NAME
aki - The command-line data processor for web content
SYNOPSIS
$ aki [options] URL
OPTIONS
-d --decoder specify deoder(default: auto detect)
--agent user agent
--timeout connection timeout
-m, --method HTTP method(default: GET)
-H, --header request header
-e , --referer referer
-b, --cookie cookie file path for request
-c, --cookie-jar file path for saving response cookie
-u, --user basic authentication credentials( "user:passwd" )
-p, --pointer JSON pointer string(See: JSON::Pointer)
-ie, --in-enc input encoding(default: utf8)
-oe, --out-enc output encoding(default: utf8)
--color colorize the result
--print_escapes show non-printable chars as "\n", "\t", etc.
--stderr print to STDERR(default: STDOUT)
--indent how many spaces in each indent(default: 4)
--raw show raw content
--verbose show verbose information
-h, --help show this help
-v, --version show the version
EXAMPLE
Easy Example:
$ aki http://example.com/json --pointer '/foo/bar/0'
---
baz 123
qux "foobar"
---
Example with OAuth header:
$ aki https://api.example.com/1.1/statuses/home_timeline.json --header 'Authorization: OAuth oauth_consumer_key="OAUTH_CONSUMER_KEY", oauth_nonce="OAUTH_NONCE", oauth_signature="OAUTH_SIGNATURE", oauth_signature_method="HMAC-SHA1", oauth_timestamp="1373763215", oauth_token="OAUTH_TOKEN", oauth_version="1.0"' --pointer '/0/entities'
---
urls [
{
display_url "example.com/foo",
expanded_url "example.com/bar",
indices [
50,
72
],
url "example.com/baz"
}
],
user_mentions []
---
CONFIGURATION
aki
command will look for a configuration file before reading its command line parameters. This function depends on Config::CmdRC.

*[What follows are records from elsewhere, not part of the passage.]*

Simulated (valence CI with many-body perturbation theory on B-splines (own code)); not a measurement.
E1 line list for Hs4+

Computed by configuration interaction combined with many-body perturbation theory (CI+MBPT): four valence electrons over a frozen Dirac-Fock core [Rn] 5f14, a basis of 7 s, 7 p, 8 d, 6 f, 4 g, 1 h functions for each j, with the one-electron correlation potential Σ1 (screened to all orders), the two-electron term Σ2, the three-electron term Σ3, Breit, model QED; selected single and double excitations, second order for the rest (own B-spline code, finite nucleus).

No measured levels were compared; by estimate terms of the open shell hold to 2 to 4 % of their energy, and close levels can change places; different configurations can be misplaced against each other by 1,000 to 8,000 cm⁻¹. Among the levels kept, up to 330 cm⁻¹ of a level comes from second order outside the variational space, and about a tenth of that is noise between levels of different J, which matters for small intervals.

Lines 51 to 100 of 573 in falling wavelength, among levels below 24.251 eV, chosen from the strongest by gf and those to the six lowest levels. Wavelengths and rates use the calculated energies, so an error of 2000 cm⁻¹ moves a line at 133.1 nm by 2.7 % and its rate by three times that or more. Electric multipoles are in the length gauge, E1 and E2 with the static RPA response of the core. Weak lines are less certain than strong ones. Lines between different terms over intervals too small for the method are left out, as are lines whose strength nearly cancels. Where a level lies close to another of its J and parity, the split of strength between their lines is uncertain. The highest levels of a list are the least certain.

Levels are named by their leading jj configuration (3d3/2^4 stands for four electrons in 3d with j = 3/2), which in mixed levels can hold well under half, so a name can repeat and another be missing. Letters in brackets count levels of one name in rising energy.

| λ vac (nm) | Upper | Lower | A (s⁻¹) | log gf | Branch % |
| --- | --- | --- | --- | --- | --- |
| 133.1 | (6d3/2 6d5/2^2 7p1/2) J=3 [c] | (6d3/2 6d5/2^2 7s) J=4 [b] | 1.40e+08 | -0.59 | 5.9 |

The configuration file is .akirc
. And the location of a configuration file is /etc
or $HOME
but if the CMDRC_DIR
environment variable is set, aki
will look for config in that directory or current
.
A sample configuration file might read:
color: 1
agent: MyAgent/1.0
AUTHOR
Dai Okabayashi <bayashi@cpan.org>
SEE ALSO
LICENSE
This module is free software; you can redistribute it and/or modify it under the same terms as Perl itself. See perlartistic.